Wednesday, August 02, 2006

Series in Critical Security 2

Recently finished Cynthia Enloe's Ethnic Soldiers: State Security in Divided Societies (1980 - University of Georgia Press). In this text she makes the interesting distinction between the semantic differences of "national security" and "state security." For Enloe, "state security is a formula for maintaining the authority of hierarchical structures," while, "national security is a formula for protecting the shared interests of a horizontally bonded citizenry" (p. 232). This is an important distinction for many obvious reasons. First, most claims of "national" security are actually "state" security programs. Second, state security formulas rarely, "protect the shared interest of a horizontally bonded citizenry." Third, the concept of a horizontally bonded citizenry is a sort of neoliberal political myth that all Americans are just Americans, which seems to be an intentional political strategy designed to make "security" into a public good that benefits everyone - so the theory goes. Through these distinctions, the use of "security" rhetoric and discourse by governments can be seen as a mode of social control and method of building hegemony. Which is basically saying that the use of references to national and state security is often in the service of preserving a particular hierarchical social order and socializing individuals to accept that social order as benign or benevolent.

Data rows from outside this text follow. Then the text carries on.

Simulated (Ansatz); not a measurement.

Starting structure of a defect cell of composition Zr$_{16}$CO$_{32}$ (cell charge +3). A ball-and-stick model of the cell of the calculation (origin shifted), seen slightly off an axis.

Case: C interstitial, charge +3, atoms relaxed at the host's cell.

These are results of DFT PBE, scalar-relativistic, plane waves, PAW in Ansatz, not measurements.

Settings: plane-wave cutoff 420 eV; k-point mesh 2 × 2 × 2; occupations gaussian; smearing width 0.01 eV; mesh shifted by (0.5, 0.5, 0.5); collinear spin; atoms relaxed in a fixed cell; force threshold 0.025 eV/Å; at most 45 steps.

In regards to this explanation of (nation-) state security policy, Samuel Huntington (pictured below) in 1957 wrote in The Soldier and the State, that, "the ordering of civil-military relations [are] basic to a nation's military security policy," (p. 2) and he continues this line of thought by asking, "what pattern of civil-military relations will best maintain the security of the American nation?" (p. 3) If we are to follow Huntington's logic, then we can understand that both the state and the nation must be structured in a way that preserves the so called "order" of both. In addition, it is the purpose of security policy to establish the capabilities of maintaining that order through civil-military relations. To contemporary policy analysts, this description of security may seem reasonable, even practical, but behind the normative language of Huntington's security concepts lie the historical foundations of a rigid American racial hierarchy, vicious genocide, white supremacist colonization, and imperial domination. If these historical foundations are the tenets to the the particular ordering of civil-military relations that Huntington claims must be maintained, then the security policies which he believes in must be related to the preservation of the governmental capacity to create and maintain a system of racial domination domestically (reference Huntington's Who Are We), as well as internationally (reference Huntington's Clash of Civilizations).



Enloe's work pivots on a useful concept she coins as, "ethnic state security maps" (p.15). She contends that these mental maps, "trace the expectations that elites have regarding the political dependability of various ethnic groups. Such mental maps become the basis for state elites structuring inter-ethnic relations in a fashion that best secures the current state structure" (p. 15). According to Enloe, "Military policies operationalize state security maps. Officials' choices in recruiting, promotions, assignments, and field deployments all articulate what state elites are usually restrained from spelling out programatically" (p. 16). Enloe has been ahead of the game for some time now. She developed these ideas nearly 30 years ago, which also speaks to enduring influence of "national security" programs in American history.

Recognizing that Enloe wrote Ethnic Soldiers in the late 70's, means that her thoeries of civil-military relations and state security did not incorporate theoretical advancements; notably critical race theory and the theory of racial formation. To me, it is interesting that her work did not recieve much aclaim. Her idea that state security policies shape and are shaped by the "ethnic identities" of groups in relation to the (nation-) state in an important theoretical contribution. Incorporating racial formation theory with Enloe's "ethnic state security maps" means describing security policies in terms of, "reproducing structures of domination based on essentialist categories of race" (Omi & Winant, 1994, Racial Formation in the U.S. p. 71). According to racial formation theory, "a racial project is simultaneously an interpretation, representation, or explanation of racial dynamics, and an effort to reorganize and redistribute resources along particular lines. Racial projects connect what race means in a particular discursive practice and the ways which both social structures and everyday experiences are racially organized, based upon that meaning" (p. 56).

In Ethnic Soldiers, Enloe categorizes ethnic groups that figure prominently in "state security maps," the following are particularly relevant for understanding the intersection of "national security" and the current immigration debate.

  1. groups residing along sensitive frontiers
  2. groups fulfilling strategic economic roles
  3. groups with sufficient political resources to challenge the existing political order

On all three accounts Latino's, specifically Mexican@s, would and do figure prominently in "national security" policies. Some policy analysts argue that 9/11 and international non-state terrorists caused immigration to be subsumed by security policies. Explaining immigration policy in this way contributes to the racial project of immigration control by obscuring the historical roots of racist immigration laws and the daily terror thier enforcement creates for immigrants of color. Rather, race has always been central to "state security" in the U.S. and regulating the colorline through laws about citizenship and immigration have always been transposed onto notions of "national security."